But in all these cases you can understand penal substitution as one metaphor for the atonement among other metaphors for the atonement, rather than as a literal distortion of justice and God’s inability to forgive without magic derived from super-human blood sacrifice. Though once again, when people are going with the anti-intellectual program demanding the sacrifice of rationality to pay for salvation then they are likely to go with both the number 1 option above and the latter literal understanding of penal substitution.

That would describe me quite well, so I’ll venture an answer…

Both, certainly.

As per Q1 above, I do believe said sin introduced both physical and spiritual death into the world, so not sure if I can be much help to you here regarding this question? But standing by if you have further questions.

thanks Daniel. Would you mind sketching out your origins model for me?

I believe special revelation (Jesus’ words, Scripture, etc.), properly understood and interpreted, to be inerrant revelation from God.

I also believe general revelation from the world (empiric scientific observations, for instance) to be inerrant, properly understood. Thus these two must always inform one another.

I am sympathetic to ID because of the science and logic involved, on many levels. However, I’m also sympathetic to the possibility of wide range of common descent, as well as conceptual common descent, as it seems to me there are obvious relations between certain animals, but which would require direct infusion of radical new leaps and technology (what has been described as punctuated equilibrium).

I am ambivalent on the details of age of earth questions, partly given Scripture’s affirmation of relativity of time, its use of phenomenological language, and the basic principle of relativity that says that time is dependent on frame of reference. The universe is 14 billion years old… by whose frame of reference? Are there not some possible observers who, were gravitation and speed within the right parameters, would have observed only 6 minutes since the Big Bang?

As for man, i simply embrace the biblical history of mankind as written in Scripture… that Jesus (and I) can trace ancestry to Adam and Eve as a novel creation, made perfectly without sin and existing without death (through having access to the tree of life) until the fall as described.

Thanks :+1:

These observers would have to be traveling at nearly the speed of light. Who might that be?

Just thinking hypothetically. My point is there simply isn’t one referent or single correct answer that gives “the” age of the universe.

I did find this interesting take…

So unless I’m very much mistaken (which has a very high likelihood, this is hardly my expertise)… when we’re talking these cosmic scales, we would never be able to perceive that we were traveling at near the speed of light even if we were… if we did, we wouldn’t know it, as we would still observe light traveling away from us at exactly c, and witness other distant phenomena under what appears natural progression given time dilation? After all, wouldn’t we be perceiving very distant galaxies and we’d assuming they were the ones traveling at near c? Unless there’s some absolute point of reference, how do we tell if some distant galaxy is traveling at near c, or if we’re the ones traveling at near c?

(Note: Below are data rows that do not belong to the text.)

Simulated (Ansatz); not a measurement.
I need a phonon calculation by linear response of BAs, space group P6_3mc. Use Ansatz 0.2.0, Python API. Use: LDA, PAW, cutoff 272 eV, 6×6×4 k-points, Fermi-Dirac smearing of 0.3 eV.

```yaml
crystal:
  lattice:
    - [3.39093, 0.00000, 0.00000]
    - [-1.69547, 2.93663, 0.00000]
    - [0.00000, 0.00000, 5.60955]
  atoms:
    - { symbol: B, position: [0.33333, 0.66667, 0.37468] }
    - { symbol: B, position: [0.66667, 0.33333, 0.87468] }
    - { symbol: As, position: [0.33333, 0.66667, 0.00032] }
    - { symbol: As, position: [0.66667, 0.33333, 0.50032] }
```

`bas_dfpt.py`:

Or is this even a meaningful question?

Or you could see this if you were rather close to a black hole…

though only for a very brief span of time.

I think it’s a great question (though I’m at the beginning level too)–paging @pevaquark?

Interesting thought question, but as the article states, we have never seen a galaxy moving at that speed, so probably just hypothetical.
Strange as it seems, while we are in motion at far slower speeds around the galaxy and the galaxy through space in relation to other galaxies, we and everything else can be considered at the center of the Big Bang, with space itself expanding causing the change in distance, rather than the galaxies moving through space away from us, for the most part. At least I think that is somewhat the case.